A home base, their own quiet space, a familiar tribe – people who have traveled the world are longing for more steadiness. They want to spend more time in one place instead of hopping from one spot to another.
That’s at least the impression I get lately. Is this an emerging trend amongst us long-term travellers and modern nomads or just a deep-rooted need that comes to life when you’ve been on the road for long enough?
Either way – I can relate to this very well. There are many aspects to the wish to stay in one place for a longer time. One that’s outstanding for me and that I’ve been thinking a lot about is friends and friendships.
How friendships feel when your life is split across countries and oceans
I’m writing this to share my experience on how friendship feels, can feel, when your home and life are split between places, countries, and across oceans.
Because it’s a special constellation when you’re living far from your closest friends. Friendships are different when living in more than one place – and sometimes you wish to be just there, in this one particular place.

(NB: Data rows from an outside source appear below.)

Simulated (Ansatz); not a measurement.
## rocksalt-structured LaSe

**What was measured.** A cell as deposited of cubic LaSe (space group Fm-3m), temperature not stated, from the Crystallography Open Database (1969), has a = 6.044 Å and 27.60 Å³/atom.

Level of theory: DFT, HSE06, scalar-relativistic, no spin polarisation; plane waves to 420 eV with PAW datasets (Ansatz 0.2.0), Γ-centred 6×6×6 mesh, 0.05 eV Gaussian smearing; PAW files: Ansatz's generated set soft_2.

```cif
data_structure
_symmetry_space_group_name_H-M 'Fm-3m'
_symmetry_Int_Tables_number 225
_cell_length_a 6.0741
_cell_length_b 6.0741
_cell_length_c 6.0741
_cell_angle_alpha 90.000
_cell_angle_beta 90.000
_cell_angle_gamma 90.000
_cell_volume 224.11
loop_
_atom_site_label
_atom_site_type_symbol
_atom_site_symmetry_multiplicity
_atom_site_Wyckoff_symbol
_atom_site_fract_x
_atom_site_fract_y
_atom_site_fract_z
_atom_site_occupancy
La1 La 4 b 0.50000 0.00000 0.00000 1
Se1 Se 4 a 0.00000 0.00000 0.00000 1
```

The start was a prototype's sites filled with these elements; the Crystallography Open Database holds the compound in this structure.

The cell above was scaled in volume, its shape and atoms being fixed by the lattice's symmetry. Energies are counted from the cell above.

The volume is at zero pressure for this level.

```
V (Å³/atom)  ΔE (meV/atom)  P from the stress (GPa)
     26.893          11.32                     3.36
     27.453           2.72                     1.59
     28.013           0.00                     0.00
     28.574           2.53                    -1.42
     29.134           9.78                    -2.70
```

As I have eventually left my Berlin home base and taken on a modern nomadic life, I have experienced many emotions thinking of and staying in touch with my best friends. And a lot of times it’s especially my girl friends in Berlin I’m missing – this close group of ladies, knowing each other so well and having fun together, supporting each other. My life-loving, powerful female tribe.
Being pulled between two worlds
I often feel like I’m pulled between two worlds – wanting to live the life that fulfills me and yet, wanting to stay close with those who I love and who I could have over for coffee every day! Although it is me deliberately making the decision to leave for somewhere else long term, I faced emotions of missing out, being neglected and hurt.
Why did she do that without me? Why didn’t she tell me? Emotions rising, irrationally, strong. I had moments of self-pity and disappointment.
I knew it wasn’t their fault. It was me, who left – and, still, I felt this way.
Long-distance friendships can be tricky, complex – and even more so when you have an ocean and half a day between you and your best friends.
The fact of physical distance remains
You would think, that in times of whatsapp, skype and instagram there shouldn’t be any obstacles. But there are. There is the fact of physical distance, all of today’s modes of communication set aside. You can try to bridge distance and time zones, but you can’t erase them.
This is something I have experienced again and again. Having your friends on whatsapp or phoning them is not the same as having them sitting next to you. Who wouldn’t rather come round and have a chat over a glass of wine after an exhausting day compared to making a call not knowing at all what the other one is up to? Even if you sent regular updates and set up long calls every fortnight, it is not the same as living in one place.
Last year I had a patch where this was a real issue for me – I felt neglected, sad and hurt. Hard feelings that I’m sure came with the physical distance between me and some of my friends. When I reached out for support, I didn’t get an answer. I felt abandoned. Like I was always there when my friends needed me, but now they weren’t there for me. I knew they were probably just stressed or occupied with other stuff, but I felt they should be supporting me in that particular moment. This was a time I thought intensely about my friendships, our foundation and what makes us stick together.
What can you say from a distance?
When you are not face-to-face, it can be harder to communicate. I was procrastinating what to say and what not to say. Balancing disappointment and understanding. What can you say, text from a distance, and what has to be said in person? On the one hand you don’t wanna be too harsh and self-righteous, on the other hand you like to let them know what you feel and think.
Intricately human, I guess. – And wouldn’t it be so intricate if there wasn’t so much love?
Back in Europe, I talked this through with one of my best friends. To me it felt like tearing down an invisible barrier that had build up between us. It was so liberating talking openly about it.
Long-distance friendships sometimes need time to adjust. And sometimes they grow stronger despite physical distance.
Having said all the above, I hope I don’t sound like I’m all complaining… It’s some of the feelings I have come to face along my nomadic journey and I felt like sharing – maybe there are some of you out there, who have similar thoughts and doubts and maybe this helps wrapping your mind around this issue.
And let me know: How do you take care of your friendships when traveling for a long time or living or working abroad? What are your experiences? Would love to start a conversation on this on Kat’s Sofa. Because we all need our tribe, no matter where we choose to be.